By crackie....back when I was young...........The laws were much more lax back in the mid-90s. Yes, you would tie your horse up to your local gun shop, make your selection, fill out some forms, pay the man, and wait, I think, three weeks for them to do a "background" check. Once you were cleared you returned to the shop, picked up your heater, and then had two chioces: go DIRECTLY HOME, no stopping, and put that pistola into the drawer never to be fired again. You could NOT take it to the range or carry it with you outside the confines of your home. Second choice similar to the first: you drove DIRECTLY to your place of business and parked it there forever.
This scenario comported with the law that allowed homeowners and business owners to have a gun on the property without needing permit.

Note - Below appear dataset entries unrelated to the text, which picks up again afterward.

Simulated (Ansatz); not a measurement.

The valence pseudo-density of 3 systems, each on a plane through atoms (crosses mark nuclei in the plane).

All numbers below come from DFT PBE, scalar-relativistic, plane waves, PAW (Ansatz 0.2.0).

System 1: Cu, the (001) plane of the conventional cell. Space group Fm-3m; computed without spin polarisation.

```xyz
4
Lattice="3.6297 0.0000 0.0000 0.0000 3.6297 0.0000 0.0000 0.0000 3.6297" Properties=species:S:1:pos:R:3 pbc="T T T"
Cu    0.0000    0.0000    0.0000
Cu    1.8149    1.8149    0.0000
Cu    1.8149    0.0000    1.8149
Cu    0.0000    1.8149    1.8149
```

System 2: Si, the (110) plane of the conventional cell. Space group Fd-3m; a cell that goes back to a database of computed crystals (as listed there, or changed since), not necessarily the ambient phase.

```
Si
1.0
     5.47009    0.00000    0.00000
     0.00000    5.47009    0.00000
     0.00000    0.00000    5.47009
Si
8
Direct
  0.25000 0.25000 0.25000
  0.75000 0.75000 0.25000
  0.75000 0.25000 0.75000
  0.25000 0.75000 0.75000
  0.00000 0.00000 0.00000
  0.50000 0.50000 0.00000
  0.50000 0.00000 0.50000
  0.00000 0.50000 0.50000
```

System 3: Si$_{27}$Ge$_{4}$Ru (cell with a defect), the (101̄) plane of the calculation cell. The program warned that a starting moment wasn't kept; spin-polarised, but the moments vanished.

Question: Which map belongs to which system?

That law had NEVER BEEN CHANGED...........BUT........another law did change which makes ownership without a permit moot. Now, Connecticut REQUIRES you to have a permit issued by them to buy a pistol, period, end of discussion. Your husband/wife can NOT gift you with one and you can't ask someone else to buy you one, either.
This State LOVES to accuse us gun owners and shooting sports people of exercising "loopholes" to our benefit which we all know is bunk. Here, however, is an excellent example of the State creating their own loophole: " Sure, Mr & Mrs Resident, you can have a gun on your property without having a permit BUT you must have a permit to buy one." The exceptions are few: A permitted gun owner dies leaving the pistols in the home, you move to CT with your handguns and leave them in the house without having a permit is the only way I can see it happening.
Finally, if you happen to have a gun like that living in the drawer, you could have a good friend who has a permit and has a range to shoot at take it and you to that range and shoot it. You, yourself, can not go alone. Again, this is all to create the web to catch those unaware of these nuances. Frustrates me to pieces.